Reputation:
I'm trying to build a web crawler with node and came across the puppeteer package which looks perfect for what I want. My end result is to gather all the links from a page, all of its text content, and then a screenshot of the page itself.
I ran the following and it appears to gather a large number of links, however on actual inspection of the site there are links that it is not gathering.
const puppeteer = require('puppeteer');
module.exports = () => {
(async () => {
const browser = await puppeteer.launch();
const page = await browser.newPage();
await page.goto('https://pixabay.com/en/columbine-columbines-aquilegia-3379045/');
await page.screenshot({ path: 'myscreenshot.png', fullPage: true });
let text = await page.$eval('*', el => el.innerText.split(' '));
text = text.map(string => {
return string.replace(/[^\w\s]/gi, '');
});
let hrefs = await page.evaluate(() => {
const links = Array.from(document.querySelectorAll('a'))

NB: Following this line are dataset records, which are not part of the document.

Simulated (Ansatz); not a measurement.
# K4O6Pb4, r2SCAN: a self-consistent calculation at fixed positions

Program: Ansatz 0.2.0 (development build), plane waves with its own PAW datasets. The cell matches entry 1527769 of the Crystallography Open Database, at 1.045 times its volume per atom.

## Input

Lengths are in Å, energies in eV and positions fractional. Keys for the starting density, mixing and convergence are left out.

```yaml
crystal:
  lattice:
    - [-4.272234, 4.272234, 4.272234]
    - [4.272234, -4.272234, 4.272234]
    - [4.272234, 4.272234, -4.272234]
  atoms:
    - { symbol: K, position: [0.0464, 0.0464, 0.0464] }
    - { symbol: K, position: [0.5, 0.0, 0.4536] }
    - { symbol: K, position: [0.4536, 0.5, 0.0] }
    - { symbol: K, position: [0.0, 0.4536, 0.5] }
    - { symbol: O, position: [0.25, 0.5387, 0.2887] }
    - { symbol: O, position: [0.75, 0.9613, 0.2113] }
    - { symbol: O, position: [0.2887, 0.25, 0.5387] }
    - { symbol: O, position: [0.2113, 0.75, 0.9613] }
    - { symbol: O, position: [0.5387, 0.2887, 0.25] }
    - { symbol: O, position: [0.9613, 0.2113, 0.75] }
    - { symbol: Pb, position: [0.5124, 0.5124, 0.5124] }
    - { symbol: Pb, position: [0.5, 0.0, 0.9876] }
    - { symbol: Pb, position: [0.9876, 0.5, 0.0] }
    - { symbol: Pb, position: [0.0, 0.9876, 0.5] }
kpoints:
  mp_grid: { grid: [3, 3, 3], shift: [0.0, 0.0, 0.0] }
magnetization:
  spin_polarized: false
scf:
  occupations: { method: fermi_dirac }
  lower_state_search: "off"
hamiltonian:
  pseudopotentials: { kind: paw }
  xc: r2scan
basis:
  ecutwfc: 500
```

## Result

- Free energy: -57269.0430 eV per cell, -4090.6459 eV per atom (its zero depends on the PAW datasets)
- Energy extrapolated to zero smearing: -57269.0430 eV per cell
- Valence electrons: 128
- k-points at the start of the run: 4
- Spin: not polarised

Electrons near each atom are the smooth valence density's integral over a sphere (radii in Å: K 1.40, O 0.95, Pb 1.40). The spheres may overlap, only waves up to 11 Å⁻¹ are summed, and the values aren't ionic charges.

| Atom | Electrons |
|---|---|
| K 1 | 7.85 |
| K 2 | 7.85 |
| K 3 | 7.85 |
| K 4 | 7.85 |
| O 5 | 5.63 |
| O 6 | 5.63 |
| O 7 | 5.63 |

return links.map(link => link.href);
});
console.log('done');
await browser.close();
})();
};
for example this link : /go/?t=image-details-shutterstock&id=699165328
is nowhere in the array of hrefs. What's worse is these are links that lead out of the site, the exact type of thing I want to do, otherwise I'm stuck only crawling the one site.
Is there a reason my script is only showing some of the links? is the querySelector too narrow or rejecting certain links?
Upvotes: 0
Views: 3302
Reputation: 19154
That links are generated by onclick
event, it saved in data-go
attribute, for example
<a data-go="image-details-shutterstock&id=458320033">
It only need to prepend /go/?t=
and to get it
return links.map(link => link.href || link.getAttribute('data-go'));
there are also empty link for menu like
<a><i class="icon icon_menu_user"></i></a>
Upvotes: 1